The Thursday Evening Reception

The Thursday Evening Reception is Dec 12th at the Wagner Noel Performing Arts Center. The event is open to the general public at no cost.  Registration is requested at  Register Here:

Learn More About Mars Rover

On August 5, 2012, the Mars Science Laboratory rover Curiosity landed in northwest Gale Crater. The landing site is on plains next to the ~5 km high Mount Sharp and near an alluvial fan. With the most sophisticated suite of scientific instruments ever employed to investigate the Martian surface, Curiosity has been assessing the character of ancient environments based on the development of facies models derived from sedimentary rocks almost 4 billion years old. As a co-investigator on this mission, Dr. Rebecca Williams uses her experience as a field geologist to aid the science team in reconstructing the geologic history preserved at Gale Crater. Terrestrial crater analogs have been particularly useful in deciphering the initial photographic and geochemical results in Gale Crater. In her presentation, Dr. Williams will discuss the rationale for selecting this landing site, will update us on rover activities and science results after fourteen months of surface operations, on the excitement of learning more about our sister planet, and provide insight into how the science team participates in daily operations from their home institutions.

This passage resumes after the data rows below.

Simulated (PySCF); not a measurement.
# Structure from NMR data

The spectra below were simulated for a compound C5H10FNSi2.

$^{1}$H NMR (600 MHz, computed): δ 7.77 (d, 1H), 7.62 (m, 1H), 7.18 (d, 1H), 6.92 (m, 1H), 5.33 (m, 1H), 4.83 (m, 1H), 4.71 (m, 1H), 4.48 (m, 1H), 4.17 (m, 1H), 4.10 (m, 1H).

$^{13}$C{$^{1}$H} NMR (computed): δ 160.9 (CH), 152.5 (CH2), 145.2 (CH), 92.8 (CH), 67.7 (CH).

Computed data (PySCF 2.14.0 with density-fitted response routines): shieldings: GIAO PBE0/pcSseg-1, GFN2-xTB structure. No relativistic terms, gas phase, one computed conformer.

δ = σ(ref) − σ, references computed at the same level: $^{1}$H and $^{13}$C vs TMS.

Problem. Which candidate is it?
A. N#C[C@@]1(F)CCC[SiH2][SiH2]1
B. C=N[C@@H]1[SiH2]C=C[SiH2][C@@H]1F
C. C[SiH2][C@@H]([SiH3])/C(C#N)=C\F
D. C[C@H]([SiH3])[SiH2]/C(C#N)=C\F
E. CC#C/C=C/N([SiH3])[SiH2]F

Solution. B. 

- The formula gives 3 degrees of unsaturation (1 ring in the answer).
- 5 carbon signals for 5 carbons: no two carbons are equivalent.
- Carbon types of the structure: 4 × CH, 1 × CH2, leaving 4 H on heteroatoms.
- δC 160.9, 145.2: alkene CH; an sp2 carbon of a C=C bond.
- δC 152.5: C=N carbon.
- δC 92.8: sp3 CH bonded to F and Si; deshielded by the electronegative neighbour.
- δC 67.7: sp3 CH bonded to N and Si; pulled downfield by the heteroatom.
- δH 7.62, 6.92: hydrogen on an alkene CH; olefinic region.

Speaker Bio: Rebecca M. E. Williams received her BA in 1995 from Franklin & Marshall College. She earned her Ph.D. in planetary science from Washington University in St. Louis in 2000. She is a senior scientist at the Planetary Science Institute. The overarching objective in her research is to understand the role of water in shaping the surface of Mars through qualitative and quantitative characterization of landforms using image and topographic datasets. Her research builds upon field observations of terrestrial fluvial landforms to enhance the interpretation of remotely sensed data from Mars. One of her research topics has been on investigating inverted channels in Utah, California, Australia, and Chile. She has served in the role of principal investigator in seven NASA-funded projects and as a team member with the MOC, CTX and THEMIS VIS cameras. In 2006, she was awarded the NASA Carl Sagan Fellowship for Early Career Researchers. She lives in Waunakee, WI, with her husband, Scott, and their two daughters.